Document Links California Mosque Attack to Far-Right Ideology
A 75-page document and livestreamed video attributed to two teenage suspects in last week's attack on the Islamic Center of San Diego show references to neo-Nazi and white nationalist ideas. The materials also contain explicit statements of misogyny that experts say have become more prominent in such circles.
NprEvidence tied to last week's attack on a California mosque includes a 75-page typewritten document and a livestreamed video attributed to the two teenage suspects. The materials show grounding in far-right and neo-Nazi thinking. One section of the document states that women are the number-two enemy after Jewish people.
It uses a dehumanizing term for women that has circulated in some online communities.
Heidi Beirich, co-founder of the Global Project Against Hate and Extremism, said the explicit misogyny marks a shift from patterns observed 10 to 15 years ago. Alex DiBranco, executive director of the Institute for Research on Male Supremacism, compared the anti-women statements to longstanding antisemitic conspiracy theories within the same ideological framework.
DiBranco noted that the suspect's document begins with Jewish people as the primary target before moving to women. She said the language follows patterns seen in prior neo-Nazi writings that link feminism to broader societal decline.
DiBranco cited the 2011 Norway attack in which the perpetrator killed 77 people and left writings blaming feminism for a supposed Muslim invasion. Elliot Chandler, CFO at Revontulet, described similar views of femininity as sources of cultural degeneracy.

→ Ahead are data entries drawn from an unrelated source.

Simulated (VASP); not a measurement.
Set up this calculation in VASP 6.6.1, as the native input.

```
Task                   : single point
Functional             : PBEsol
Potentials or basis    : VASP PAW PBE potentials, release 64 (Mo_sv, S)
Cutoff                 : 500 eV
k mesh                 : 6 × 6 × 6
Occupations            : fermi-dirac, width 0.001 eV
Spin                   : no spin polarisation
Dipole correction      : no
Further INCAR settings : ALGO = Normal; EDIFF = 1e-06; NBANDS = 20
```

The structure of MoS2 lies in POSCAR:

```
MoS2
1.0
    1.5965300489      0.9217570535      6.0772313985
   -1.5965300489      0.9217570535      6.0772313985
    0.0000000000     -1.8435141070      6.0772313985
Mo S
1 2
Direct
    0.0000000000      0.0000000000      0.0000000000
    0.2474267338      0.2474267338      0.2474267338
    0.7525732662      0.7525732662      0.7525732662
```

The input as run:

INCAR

Matthew Kriner, executive director of the Institute for Countering Digital Extremism, said the video and document follow the format used in the 2019 Christchurch mosque attacks. The materials were uploaded to an online forum that shares graphic content of violence.
The attack occurred at the Islamic Center of San Diego. Some social media posts claimed the incident was staged, but investigators have not supported those assertions.